Norwegian student Victoria Brustad on breaking out of the bubble of her home city Oslo, and broadening her perspective on life by moving to the multicultural mecca of London’s East End.  

Victoria Brustad, 23, moved to Aldgate East from Oslo in 2021 when she was 20 to study Politics and International Relations at Goldsmiths University. She came to the UK to break out of Oslo’s ‘small bubble’ and meet people with different perspectives on life. She now studies journalism and wants to be a political journalist.

‘Even though Oslo is a big city, it feels like everyone is the same person. We all just think the same, act the same, and have the same opinions on everything. And if you don’t, then you’re kind of an outsider. I was so sick of that environment. I wanted something that challenged me more than what that city offered.’

Brustad lives in a three-bedroom flat just behind the East London Markazi Masjid Mosque with a friend from home and two people she’s met from university. The walls of her living room are decorated in an amalgamation of drawings.

 ‘When my housemates and I moved here, the place felt so bland and empty. We wanted to fill it with life and love. We get everyone who visits to draw a picture for us. Then we have a piece of all of our friends on the wall’. 

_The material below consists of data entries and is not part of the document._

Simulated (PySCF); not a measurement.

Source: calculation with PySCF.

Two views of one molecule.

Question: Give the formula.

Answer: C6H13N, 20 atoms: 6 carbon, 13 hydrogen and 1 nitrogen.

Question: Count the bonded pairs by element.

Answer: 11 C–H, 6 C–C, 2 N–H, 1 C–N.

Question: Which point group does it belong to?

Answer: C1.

Victoria's wall of art in her home in Aldgate East
The wall full of friend’s art. Photo by Alice Chapman © Social Streets CIC.

Did you have any culture shock when moving to the Whitechapel area?

‘Yes, I think I did. Where I’m from, the majority are white Norwegians, and there is not a strong sense of religion. Whilst here it’s the complete opposite. There are a lot of people from different countries and cultures. That was a shock in itself. But it is also so nice to experience things like everyone heading to the mosque around the corner or seeing shops selling foods I have never heard of. 

I think every time someone comes to visit me from back home, they also get a bit of a shock. Not in a negative way. But just because it’s so different. I’ve learned to love it. I find it so refreshing.’ 

Do you feel a sense of home in Aldgate and would you see yourself living here longer term? 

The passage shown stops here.